Okay, because everyone in America is like, “It’s passed!” I’m like, “No, it hasn’t passed.” So what’s happened is that the government put out… it was a voluntary postal survey, so the vote that came back was a survey. It wasn’t a plebiscite, it wasn’t any sort of change to the constitution; it was a survey. It was statistics. And so now the government has that information, that shows that the majority of Australia wants marriage equality, and they’re going to take it to parliament and get parliament, because that’s how a constitution changes. So, it hasn’t passed.
I’m pissed off that the survey happened. It was a waste of taxpayers money and it created a really unsafe environment for the queer community in Australia. And I think, as much as the majority voted in support of marriage equality, it pains me that 39 percent of the country didn’t, and it scares me. It has to pass, it has to, and I think it will pass by probably the end of the year.
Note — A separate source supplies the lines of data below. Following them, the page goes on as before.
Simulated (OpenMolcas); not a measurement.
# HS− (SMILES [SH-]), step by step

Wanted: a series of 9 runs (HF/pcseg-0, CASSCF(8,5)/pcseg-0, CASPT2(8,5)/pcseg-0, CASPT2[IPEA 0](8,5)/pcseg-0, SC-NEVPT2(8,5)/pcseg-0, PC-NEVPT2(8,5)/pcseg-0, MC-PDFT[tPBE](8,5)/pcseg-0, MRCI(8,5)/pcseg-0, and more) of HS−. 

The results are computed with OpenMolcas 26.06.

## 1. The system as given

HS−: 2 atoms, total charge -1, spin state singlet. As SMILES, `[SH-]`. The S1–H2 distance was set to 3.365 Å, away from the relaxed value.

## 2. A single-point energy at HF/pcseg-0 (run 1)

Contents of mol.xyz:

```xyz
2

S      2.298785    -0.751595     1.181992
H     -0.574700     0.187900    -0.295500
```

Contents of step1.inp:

There’s so much good to come of it, and I was filled with resentment when that survey came out, and I was really, really disappointed with the procedures to this, arguably, means to an end, which was totally unnecessary… But it’s great to know that the majority is for it. That is wonderful. Given that in the early ’80s, homosexual conduct was punishable with 10 years imprisonment. So we’ve gone a very long way. But, it’s still just so backwards that it’s been such a long process. So it hasn’t passed yet. We’ve got to keep going.